The present invention relates to a molybdenum-containing composition which can be used in various types of applications. Initially, the present invention is described in connection with the use of the composition as an additive in admixture with a lubricating oil in which it functions as a friction modifier; the composition has, however, other uses as described hereinafter.
Friction modifiers, for example, in the form of a particular compound or in admixture with other compounds, are well known as additives which are included in lubricants and which function to improve the lubricating properties of the lubricant, for example, a motor oil. A lubricant is itself a material which upon application to a surface functions to reduce friction between moving surfaces. It is beneficial to reduce such friction for a variety of reasons, including the reduction of heat generation, of surface fatigue, and of the formation of “wear particles” which have an adverse effect on the surfaces being lubricated, typically metallic surfaces.
The prior art discloses many types of compounds which function as friction modifiers, including compounds which contain both molybdenum (Mo) and sulfur (S). There are views that support the notion that a Mo-containing compound must contain also S for the compound to function effectively as a friction modifier. There are, however, disadvantages associated with the use of a Mo and S-containing compound. For example, it has been reported that lubricants containing such compounds cause corrosion of metal surfaces lubricated therewith; also, there are various Mo- and S-containing compounds that are insoluble in lubricating oils to the extent that their effectiveness as a friction modifier is affected adversely.
The present invention relates to the provision of a composition which includes Mo, including a Mo-containing composition which does not require the presence of S in order to function effectively and efficiently as a friction modifier.
The present invention includes the provision of a reactive composition comprising:
(A) a glycerol monoester (GMO), preferably about 35 to about 65 wt. % of the monoester;
(B) an acid amide in which the chain length of the acid portion comprising the amide contains about 8 to about 28 carbon atoms, preferably about 15 to about 45 wt. % of the acid amide; and
(C) a molybdenum compound in which the oxidation state of the molybdenum is +6 (hereafter for convenience “Mo+6”), preferably about 5 to about 25 wt. % of the molybdenum compound.
Unless stated otherwise, as used herein, “wt. %” means percent by weight based on the total weight of the composition.
The present invention includes also a product prepared by reacting a reactive composition as described hereinabove.
In addition, the present invention includes the provision of a product in the form of a composition which is useful as a friction modifier and which comprises a mixture of the following:
(A) a compound prepared by reacting a Mo+6 (hereafter “a Mo reactant”) with an acid amide in which the chain length of the acid portion comprising the amide contains about 8 to about 28 carbon atoms (hereafter “an acid amide”), the compound hereof comprising preferably about 25 to about 60 wt. % of the mixture;
(B) a compound prepared by reacting a Mo reactant with a glycerol monoester, the compound hereof comprising preferably about 25 to about 40 wt. % of the mixture; and
(C) a compound prepared by reacting a Mo reactant, an acid amide, and a glycerol monoester, the compound hereof comprising preferably about 10 to about 25 wt. % of the mixture.

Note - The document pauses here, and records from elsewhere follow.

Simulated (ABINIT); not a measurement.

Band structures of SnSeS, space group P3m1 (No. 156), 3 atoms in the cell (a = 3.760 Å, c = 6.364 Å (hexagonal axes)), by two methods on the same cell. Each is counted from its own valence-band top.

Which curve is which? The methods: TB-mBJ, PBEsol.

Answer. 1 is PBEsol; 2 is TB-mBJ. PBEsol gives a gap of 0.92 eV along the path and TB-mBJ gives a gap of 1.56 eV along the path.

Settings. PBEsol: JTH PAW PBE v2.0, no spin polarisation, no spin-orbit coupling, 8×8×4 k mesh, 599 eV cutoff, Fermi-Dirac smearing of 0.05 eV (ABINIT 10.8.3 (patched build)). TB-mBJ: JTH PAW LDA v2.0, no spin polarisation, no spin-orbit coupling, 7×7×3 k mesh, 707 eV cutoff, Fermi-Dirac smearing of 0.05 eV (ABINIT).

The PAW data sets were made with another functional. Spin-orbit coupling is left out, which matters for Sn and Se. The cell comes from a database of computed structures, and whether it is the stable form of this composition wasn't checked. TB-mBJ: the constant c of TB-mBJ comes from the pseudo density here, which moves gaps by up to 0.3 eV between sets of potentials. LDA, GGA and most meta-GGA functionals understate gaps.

Another aspect of the present invention is the provision of a method which comprises:
(A) heating a mixture of the following compounds:
An additional aspect of the present invention is the provision of a lubricating composition, preferably a composition comprising a lubricating oil, in admixture with an additive which comprises a product that is described hereinabove and that has the properties of a friction modifier. In preferred form, the lubricating composition comprises about 0.1 to about 1 wt. % of the additive.
There are various beneficial aspects associated with the provision of the present invention; for example, consider the following. A friction modifier within the scope of the present invention has the ability to improve the lubricating properties of a lubricant by at least about 0.3 wt. %. According to industry standards, such improvement is measured by frictional properties using instruments such as a High Frequency Reciprocating Rig (HFRR) and a Mini Traction Machine (MTM). Such improvement can be achieved without the use of sulfur; accordingly, in preferred form, the friction modifier contains no sulfur or is substantially sulfur-free, that is, contains no greater than about 0.01 wt. % of sulfur. Friction modifiers within the scope of the present invention are soluble in many types of popularly used lubricants and are also compatible with many types of popularly used additives that are used in lubricating compositions. For example, the present invention includes within its scope lubricating compositions which contain a friction modifier of the present invention and which are precipitate- and haze-free, including compositions which contain also additives which function to improve properties of the lubricating composition. The nature of a composition comprising a friction modifier hereof is such that, relative to other Mo-containing friction modifiers, friction modifiers within the scope of the present invention can include higher amounts of Mo than such other modifiers.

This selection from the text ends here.